In the first half hour we each consumed four double whiskies. After this, I was walking on air, but retained enough wit to keep my tape recorder running for the profile interview (for The Field) which was the purpose of the meeting. He was then 71, in good trim, and his eyes twinkled with humour. He was full of good stories.
After a broadcast by Winston Churchill during the war, the Prime Minister turned to Snagge and poured him a glass of champagne in an enormous balloon. When Snagge demurred, Churchill turned on him. "You will drink this and you will enjoy it. If you do not it will go down the drain - without of course going through the usual channels."

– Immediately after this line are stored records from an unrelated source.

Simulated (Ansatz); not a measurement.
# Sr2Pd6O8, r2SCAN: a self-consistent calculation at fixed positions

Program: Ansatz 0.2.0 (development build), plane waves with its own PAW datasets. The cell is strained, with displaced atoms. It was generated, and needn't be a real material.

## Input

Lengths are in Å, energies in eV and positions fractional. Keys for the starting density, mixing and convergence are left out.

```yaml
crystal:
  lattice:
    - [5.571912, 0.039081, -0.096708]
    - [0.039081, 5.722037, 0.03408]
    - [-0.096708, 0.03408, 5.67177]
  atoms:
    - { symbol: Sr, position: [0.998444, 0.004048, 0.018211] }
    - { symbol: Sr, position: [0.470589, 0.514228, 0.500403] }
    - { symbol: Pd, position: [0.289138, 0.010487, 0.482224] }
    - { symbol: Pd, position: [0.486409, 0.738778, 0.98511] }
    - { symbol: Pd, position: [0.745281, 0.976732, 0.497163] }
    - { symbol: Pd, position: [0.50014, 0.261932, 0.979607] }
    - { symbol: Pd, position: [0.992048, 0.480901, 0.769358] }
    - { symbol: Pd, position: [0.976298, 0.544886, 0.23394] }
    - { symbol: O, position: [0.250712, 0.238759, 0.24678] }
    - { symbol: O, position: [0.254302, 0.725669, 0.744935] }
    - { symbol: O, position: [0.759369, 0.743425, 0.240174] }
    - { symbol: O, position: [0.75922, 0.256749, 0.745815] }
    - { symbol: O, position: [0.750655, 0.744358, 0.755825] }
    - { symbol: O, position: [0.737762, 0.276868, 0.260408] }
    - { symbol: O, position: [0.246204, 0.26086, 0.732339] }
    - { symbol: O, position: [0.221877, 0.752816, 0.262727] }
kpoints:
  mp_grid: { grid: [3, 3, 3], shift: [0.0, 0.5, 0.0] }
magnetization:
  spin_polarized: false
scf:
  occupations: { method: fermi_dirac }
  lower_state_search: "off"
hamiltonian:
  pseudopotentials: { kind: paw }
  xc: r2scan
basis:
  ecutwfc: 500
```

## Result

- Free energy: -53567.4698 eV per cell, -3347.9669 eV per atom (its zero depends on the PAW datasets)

During the Coronation in 1953, Snagge described the service from a box above the high altar in Westminster Abbey. He told me: "All went smoothly until I said 'the Archbishop now moves to the high altar for the introit "O God our defender".' The Archbishop was out of my sight, when to my horror, I heard him say 'Let us pray'."
I thought 'Oh my God, I've done it. They've altered the service and not told me.' There was a deathly hush which seemed to go on for ever, but in fact was only about 30 seconds, then to my intense relief I heard the words of the introit "O God our defender"."
A few days later he met the Archbishop at Lambeth Palace. The Archbishop explained that he had turned over two pages of the service, but that his chaplain had corrected him. How had Snagge filled the gap? "I did what you told me - and no one in the Abbey prayed harder than I did."